Dricus Du Plessis points to Alexander Volkanovski as example of why he turned down UFC 300 offer


Dricus Du Plessis stands by his decision not to fight at UFC 300.

Middleweight champion Du Plessis (21-2 MMA, 7-0 UFC) was called by the UFC to defend his title against Israel Adesanya (24-3 MMA, 13-3 UFC) on the historic card April 13 at T-Mobile Arena in Las Vegas.

He turned it down.

Du Plessis was recovering from a broken foot suffered in his title win over Sean Strickland less than three months before that at UFC 297, and wasn’t going to risk fighting compromised.

“I won’t say numbers just because I don’t like it, but I don’t think people understand the amount of money they offered me to fight at UFC 300,” Du Plessis told Fight Wave. “You don’t understand the bitter pill it was to say no to that fight. I had a broken foot. What do you guys want? The fight was eight weeks after.”

Du Plessis referenced former featherweight champion Alexander Volkanovski’s bold move of stepping in on just 10 days’ notice to rematch lightweight champion Islam Makhachev at UFC 294. He was knocked out in Round 1, then lost his featherweight title to Ilia Topuria also by knockout at UFC 298.
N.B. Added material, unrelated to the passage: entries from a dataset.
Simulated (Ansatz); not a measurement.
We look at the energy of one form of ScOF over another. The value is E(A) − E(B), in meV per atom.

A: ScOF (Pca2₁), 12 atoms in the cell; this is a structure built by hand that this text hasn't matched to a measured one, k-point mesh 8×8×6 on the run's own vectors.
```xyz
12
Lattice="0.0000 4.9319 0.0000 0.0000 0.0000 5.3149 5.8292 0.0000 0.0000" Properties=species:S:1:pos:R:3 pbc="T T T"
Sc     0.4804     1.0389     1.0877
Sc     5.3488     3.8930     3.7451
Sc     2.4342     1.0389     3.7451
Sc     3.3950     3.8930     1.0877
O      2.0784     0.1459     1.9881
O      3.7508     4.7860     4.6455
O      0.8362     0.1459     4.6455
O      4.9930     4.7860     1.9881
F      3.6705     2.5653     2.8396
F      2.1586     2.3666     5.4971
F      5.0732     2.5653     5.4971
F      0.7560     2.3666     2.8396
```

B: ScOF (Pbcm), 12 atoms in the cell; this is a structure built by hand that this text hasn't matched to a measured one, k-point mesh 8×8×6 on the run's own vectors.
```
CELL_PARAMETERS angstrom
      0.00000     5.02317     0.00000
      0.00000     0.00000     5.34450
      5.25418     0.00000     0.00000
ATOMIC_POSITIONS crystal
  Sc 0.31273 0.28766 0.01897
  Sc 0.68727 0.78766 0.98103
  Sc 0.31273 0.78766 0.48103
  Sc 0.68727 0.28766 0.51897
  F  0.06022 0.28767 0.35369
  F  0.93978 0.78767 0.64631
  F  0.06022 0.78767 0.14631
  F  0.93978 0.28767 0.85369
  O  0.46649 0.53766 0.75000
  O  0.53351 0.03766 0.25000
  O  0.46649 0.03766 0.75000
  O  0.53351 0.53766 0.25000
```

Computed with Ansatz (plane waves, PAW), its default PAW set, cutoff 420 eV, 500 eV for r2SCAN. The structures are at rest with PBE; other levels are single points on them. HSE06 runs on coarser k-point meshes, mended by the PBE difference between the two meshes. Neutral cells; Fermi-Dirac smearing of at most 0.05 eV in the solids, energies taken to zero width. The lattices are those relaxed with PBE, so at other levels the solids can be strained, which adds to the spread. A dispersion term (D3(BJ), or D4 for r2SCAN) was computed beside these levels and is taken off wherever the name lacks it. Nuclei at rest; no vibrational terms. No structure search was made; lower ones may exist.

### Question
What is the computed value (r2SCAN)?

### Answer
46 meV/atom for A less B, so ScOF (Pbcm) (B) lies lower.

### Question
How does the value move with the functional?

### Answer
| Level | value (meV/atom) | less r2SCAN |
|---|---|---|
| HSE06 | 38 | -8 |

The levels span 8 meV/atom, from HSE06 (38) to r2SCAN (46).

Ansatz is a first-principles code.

“This is your career, you have to be smart about it,” Du Plessis said. “Look at Alex Volkanovski. …As a champion stepping in on a week’s notice. That is so bad ass, but what happened? What favors did that do him? Yeah, he got money. That’s not why I do this.

“He got money, but he got knocked out because obviously he didn’t have time to prepare for that fight. Do you think that anybody went, ‘Oh, but he took it on short notice?’ No, everybody went, ‘he got knocked out.’ He still got knocked out, still has that loss then lost his title.”